Cumulative max for each group.

Returns
Type	Description
`Series or DataFrame`	Cumulative max for each group.

cummin

cummin(
 *args, numeric_only: bool = False, **kwargs
) -> bigframes.dataframe.DataFrame

Cumulative min for each group.

Returns
Type	Description
`Series or DataFrame`	Cumulative min for each group.

cumprod

cumprod(*args, **kwargs) -> bigframes.dataframe.DataFrame

Cumulative product for each group.

Returns
Type	Description
`Series or DataFrame`	Cumulative product for each group.

cumsum

cumsum(
 *args, numeric_only: bool = False, **kwargs
) -> bigframes.dataframe.DataFrame

Cumulative sum for each group.

Returns
Type	Description
`Series or DataFrame`	Cumulative sum for each group.

diff

diff(periods=1) -> bigframes.series.Series

First discrete difference of element. Calculates the difference of each element compared with another element in the group (default is element in previous row).

Returns
Type	Description
`Series or DataFrame`	First differences.

expanding

expanding(min_periods: int = 1) -> bigframes.core.window.Window

Provides expanding functionality.

Returns
Type	Description
`Series or DataFrame`	An expanding grouper, providing expanding functionality per group.

kurt

kurt(*, numeric_only: bool = False) -> bigframes.dataframe.DataFrame

Return unbiased kurtosis over requested axis.

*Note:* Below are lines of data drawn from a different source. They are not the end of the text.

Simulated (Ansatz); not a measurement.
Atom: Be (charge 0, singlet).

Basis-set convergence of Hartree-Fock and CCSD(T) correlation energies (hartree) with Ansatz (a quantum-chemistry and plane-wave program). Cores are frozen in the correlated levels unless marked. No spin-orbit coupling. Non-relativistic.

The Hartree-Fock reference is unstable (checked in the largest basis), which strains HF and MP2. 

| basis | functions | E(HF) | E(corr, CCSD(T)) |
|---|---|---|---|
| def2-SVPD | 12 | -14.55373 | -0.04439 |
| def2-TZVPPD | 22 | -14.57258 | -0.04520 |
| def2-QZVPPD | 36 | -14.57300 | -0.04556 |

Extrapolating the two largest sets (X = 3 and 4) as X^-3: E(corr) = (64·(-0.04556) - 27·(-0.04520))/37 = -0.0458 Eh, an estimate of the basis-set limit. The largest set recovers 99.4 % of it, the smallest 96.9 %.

Kurtosis obtained using Fisher's definition of kurtosis (kurtosis of normal == 0.0). Normalized by N-1.

Parameter
Name	Description
`numeric_only`	`bool, default False` Include only `float`, `int` or `boolean` data.

kurtosis

kurtosis(*, numeric_only: bool = False) -> bigframes.dataframe.DataFrame

API documentation for kurtosis method.

max

max(numeric_only: bool = False, *args) -> bigframes.dataframe.DataFrame

Compute max of group values.

Parameters
Name	Description
`numeric_only`	`bool, default False` Include only float, int, boolean columns.
`min_count`	`int, default 0` The required number of valid values to perform the operation. If fewer than `min_count` and non-NA values are present, the result will be NA.

Returns
Type	Description
`Series or DataFrame`	Computed max of values within each group.

mean

mean(numeric_only: bool = False, *args) -> bigframes.dataframe.DataFrame

Compute mean of groups, excluding missing values.

Parameter
Name	Description
`numeric_only`	`bool, default False` Include only float, int, boolean columns.

Returns
Type	Description
`pandas.Series or pandas.DataFrame`	Mean of groups.

median

median(
 numeric_only: bool = False, *, exact: bool = True
) -> bigframes.dataframe.DataFrame

Compute median of groups, excluding missing values.

Parameters
Name	Description
`numeric_only`	`bool, default False` Include only float, int, boolean columns.
`exact`	`bool, default True` Calculate the exact median instead of an approximation.

Returns
Type	Description
`pandas.Series or pandas.DataFrame`	Median of groups.

min

min(numeric_only: bool = False, *args) -> bigframes.dataframe.DataFrame

Compute min of group values.

Parameters
Name	Description
`numeric_only`	`bool, default False` Include only float, int, boolean columns.
`min_count`	`int, default 0` The required number of valid values to perform the operation. If fewer than `min_count` and non-NA values are present, the result will be NA.

Returns
Type	Description
`Series or DataFrame`	Computed min of values within each group.

nunique

nunique() -> bigframes.dataframe.DataFrame

Return DataFrame with counts of unique elements in each position.

prod

prod(numeric_only: bool = False, min_count: int = 0)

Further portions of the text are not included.